RUSSIAN DIRECTOR SLAMS CRITICS OVER CANNES ENTRY

Anna Malpas
05.12.2010
news.yahoo.com

MOSCOW – Russia's Oscar-winning director Nikita Mikhalkov on Wednesday angrily rejected poor reviews of his Cannes entry Burnt by the Sun 2, accusing critics of personal attacks against him.

The World War II drama, which will show in competition at Cannes, received a squall of negative reviews after it opened on April 22. So far it has earned six million dollars at the box office, a fraction of its budget. Announced as the most costly film ever made in Russia, Burnt by the Sun 2 had a budget that was reportedly as high as 55 million dollars. It is a sequel to an elegiac 1930s-set drama which won the Cannes grand prize in 1994.

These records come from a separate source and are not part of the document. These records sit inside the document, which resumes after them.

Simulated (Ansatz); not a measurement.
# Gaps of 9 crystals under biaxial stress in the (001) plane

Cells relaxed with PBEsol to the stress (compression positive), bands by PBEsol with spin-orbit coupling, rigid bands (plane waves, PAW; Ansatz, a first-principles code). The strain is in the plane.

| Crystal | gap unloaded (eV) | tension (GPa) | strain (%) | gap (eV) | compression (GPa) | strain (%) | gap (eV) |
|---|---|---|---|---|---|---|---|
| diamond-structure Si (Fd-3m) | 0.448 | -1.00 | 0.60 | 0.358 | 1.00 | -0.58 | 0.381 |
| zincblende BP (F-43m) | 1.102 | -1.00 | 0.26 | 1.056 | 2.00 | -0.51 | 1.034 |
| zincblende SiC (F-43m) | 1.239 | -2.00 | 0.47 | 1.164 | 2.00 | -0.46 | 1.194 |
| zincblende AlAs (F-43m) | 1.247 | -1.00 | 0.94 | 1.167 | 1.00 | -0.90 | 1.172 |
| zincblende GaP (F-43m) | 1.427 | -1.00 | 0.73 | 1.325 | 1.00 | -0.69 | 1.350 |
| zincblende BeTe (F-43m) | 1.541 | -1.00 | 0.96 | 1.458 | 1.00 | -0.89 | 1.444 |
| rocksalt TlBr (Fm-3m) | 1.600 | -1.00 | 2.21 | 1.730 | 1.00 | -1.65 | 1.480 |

At a news conference in Moscow Wednesday, Mikhalkov acknowledged that the new film "isn't being watched as much as I would like." But he sneered at Russian film critics, many of whom have been harsh about his work. "For me at the moment, film criticism has simply died. It is nailed down in its coffin and should be put five metres down in the earth," Mikhalkov said.

Many critics panned the film, a sequel to the 1995 Oscar-winning Burnt by the Sun that follows the same characters through WWII trenches, evacuation and Nazi-occupied territory. "This "great cinema" turned out to be the biggest fraud in the history of Russian filmmaking," Ksenya Larina said in a review for Echo of Moscow radio. "Over three hours, the viewer learns no more of the plot than from a two-minute trailer," the popular daily Moskovsky komsomoletz complained.

Mikhalkov, 64, who is well known in Russia as a public figure and supporter of Prime Minister Vladimir Putin, accused critics of making personal attacks on him. He said he was proud the film was selected for Cannes. "It was a surprise that the picture got into the Cannes competition. For me it's extremely important that the film was selected among the 15 films." But he accused Russian critics of failing to support the film. "How will we survive if, God forbid, it receives a prize?" he accused critics of saying.

The film has already attracted controversy in the Western press. France's Le Monde called the film a "hymn to Stalin," while the Libération newspaper described its selection as "mysterious," Variety reported. Stalin appears in several scenes in the film, relaxing at his dacha and questioning a secret police officer.

Mikhalkov dismissed the claim that the film is pro-Stalin, however, saying that he tried to present a balanced picture. "To erase the name of Stalin from our life because it's frightening to name him or to elevate him as our only hope – both of these are absolutely wrong," he said.

Russian critic Anton Dolin predicted that the controversy would be good publicity for the film. "All this, at the end of the day, can only be an extra factor to support the film," he told AFP from Cannes. "Now it's for sure that no one will skip the showing."